“Different to,” upgraded

A few years ago, I called “different to” (as opposed to the American “different from” or “different than”) a “doobious NOOB”–meaning that there was no sign of it becoming popular in the U.S. But since reader Hal Hall recently spotted this sentence in the online publication Quartz

One company, Canada’s D-Wave, which uses a different process to IBM’s, claims to have already built a commercially viable computer with 1,000 qubits.

–I’m upgrading it to “On the Radar.”

 

17 thoughts on ““Different to,” upgraded

  1. In Brit English, different from is the correct form.
    To and than are used but incorrect, although Blamires (Bloomsbury 1994) cites Bronte’s us of “to” and Burchfield (OUP 1985) mentions “than” having been used by Addison, Steele, Carlyle and Thackeray. Both sources maintain “from” is more usually correct.
    Mmmm.

  2. Anecdotally, I feel like I’ve been seeing “different to” increasingly in US writing of late, but I can’t point to a specific example at the moment. “Quartz” appears to be a US publication, more or less (owned by Atlantic Monthly), but their “About Us” statement emphasizes their “global worldview.” I couldn’t find a byline for this article, but it’s possible that it was penned by a Brit.

    1. The byline ‘Mike Murphy’ is at the top of that series of articles. His LinkedIn entry says he went to high school in London and worked there too before taking his current job in the US.
      As a British speaker, my habit is to use ‘different from’ and ‘different to’ about equally but never ‘different than’.
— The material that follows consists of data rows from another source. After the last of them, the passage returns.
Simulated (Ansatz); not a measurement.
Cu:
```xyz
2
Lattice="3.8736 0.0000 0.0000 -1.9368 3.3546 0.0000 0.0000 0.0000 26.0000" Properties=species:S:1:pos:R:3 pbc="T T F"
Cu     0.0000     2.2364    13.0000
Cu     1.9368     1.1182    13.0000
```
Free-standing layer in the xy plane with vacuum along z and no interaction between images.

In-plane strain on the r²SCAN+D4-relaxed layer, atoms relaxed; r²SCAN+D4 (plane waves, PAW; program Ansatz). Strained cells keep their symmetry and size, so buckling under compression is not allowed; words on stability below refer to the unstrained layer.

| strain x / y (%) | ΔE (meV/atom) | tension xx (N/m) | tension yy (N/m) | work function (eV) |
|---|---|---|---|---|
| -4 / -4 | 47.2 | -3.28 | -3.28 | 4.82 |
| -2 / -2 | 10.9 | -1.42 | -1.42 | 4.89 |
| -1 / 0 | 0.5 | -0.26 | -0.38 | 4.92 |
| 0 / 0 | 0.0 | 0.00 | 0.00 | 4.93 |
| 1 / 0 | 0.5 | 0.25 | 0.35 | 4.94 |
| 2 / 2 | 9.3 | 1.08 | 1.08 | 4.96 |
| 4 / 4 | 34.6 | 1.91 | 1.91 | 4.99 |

  3. The 1965 revision I have of Eric Partridges Usage and Abusage gives both different from and different to as being correct. Certainly, different to is what I mostly use

  4. Bryan A. Garner’s Modern American Usage (3d Ed.) provides a nuanced view. Note his “should generally prefer,” which for him is unusually strong hedging: “‘Different than’ is often considered inferior to ‘different from’… [argument citing use of ‘than’ with comparative adjectives]….Thus, writers should generally prefer ‘different from’…Still, it is indisputable that ‘different from’ is sometimes idiomatic, and even useful.”

    He treats “different to” entirely separately as “common and unobjectionable BrE…”

    The successor to Modern American Usage is due out in April under the much more ambitious title and scope, Garner’s Modern English Usage. I’ll be interested to see how this entry may have changed.

  5. If you require any proof that “different from” is correct and “different to” or “different than” is wrong, just substitute “differs” for “is different”. You would always say something “differs from” and would never say something “differs to” or “differs than”. With apologies for all the exclamation marks…

  6. Every time I encounter this one, it just rubs my ears the wrong way.

    Different means not alike, as in far apart, as in “different from”.
    Similar means alike, as in not far apart, as in “similar to”.

    You wouldn’t say similar from, would you?
    Of course not, that’s dumb.
    So why would you say different to?

  7. As I may have mentioned elsewhere, I’ve been using “different from” my whole life since that’s what I was taught in school, but I hear “different than” quite frequently here in the U.S. Since you made me aware of “different to,” and only since then, I now hear that construction rather frequently in British TV programs exported to the United States.

    BTW, whatever program is checking my spelling here, it flagged my use of “programmes” in the previous sentence, referring to “British TV programmes,” so I changed it to the U.S. spelling.

  8. Hmm. I dislike hearing “different to” as well. But just musing here…could “different to” be some kind of contraction of “different as compared to…”?